Why The Stock Market Rally is Real!

Since the credit crisis began in August 2007, experts have agreed that there is no magic bullet solution. The general view is that world economies will eventually recover but the healing process will take time. Along those lines, here is REAL data that represents REAL steps in the right direction.

Here are two recent examples:

  • Global credit markets continue to thaw as government cash injections and interest rate cuts kick in. Last Friday, the London interbank offered rate (Libor) – the interest rate banks charge each other for loans – fell the most in eight weeks to 0.85% for three-month U.S. dollar loans. Libor, which determines rates on everything from car loans to mortgages, peaked at 4.82% at the height of the financial crisis last October. Last Friday’s fall in three-month Libor was the 33rd consecutive day of declines – the longest stretch dating back to January 2008.
  •  Last Friday also marked the 10th consecutive day of gains for the Baltic Dry Index, which tracks ocean shipping rates for commodities. This was the longest advance in three months and the index hadn’t been that high since last October. The index is followed by economists since it can provide insight into the level of demand for raw materials in global markets.

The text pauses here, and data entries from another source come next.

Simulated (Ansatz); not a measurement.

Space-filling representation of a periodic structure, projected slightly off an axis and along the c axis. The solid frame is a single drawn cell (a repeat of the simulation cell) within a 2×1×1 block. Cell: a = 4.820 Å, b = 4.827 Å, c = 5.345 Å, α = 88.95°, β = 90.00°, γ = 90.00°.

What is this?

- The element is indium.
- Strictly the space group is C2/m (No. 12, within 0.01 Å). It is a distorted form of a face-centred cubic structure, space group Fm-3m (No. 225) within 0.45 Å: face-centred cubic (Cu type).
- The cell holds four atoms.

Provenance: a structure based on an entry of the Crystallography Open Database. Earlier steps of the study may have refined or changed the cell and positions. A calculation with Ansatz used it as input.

Whether it’s banks starting to lend again, demand for raw materials picking up around the world, improved housing affordability in the US or the fact that the stock market rally since March 9th is now the largest and second-longest rally in the past 18 months, it seems step by step the pieces required for recovery are falling into place (albeit baby steps).

That said, the recovery path could still look like “one step forward, two steps back” for a while as we were reminded last week by weaker than expected April retail sales in the US and soft Q1 manufacturing sales data in Canada.

However, we can see that the LIBOR rate, the key indicator for credit movement, has decreased drastically.  By all economic measures, this is a great sign for business and as such, a good sign for investors!


  1. While I agree investor sentiment has significant improved, I don’t think the economic rebound is sustainable once global government stimulus funds are spent. Corporate profits are still looking bad. Thus, I think we are still in a bear market rally, although a very extended one.

  2. The rally is not real, in the sense of a true rally. This is a recovery from the market being historically oversold. Investors have realized the economy isn’t falling into the abyss, and that we’re most likely in for slow growth or stagnation. I expect the markets to bounce around where they are now, 200-300 points either way. Until the clowns in Washington stop meddling in the markets, and put a hold on their reckless spending there is little reason to expect any growth.

  3. Great site Tyler! You should consider puting dates on your posts though, especially since you’re writing about the market.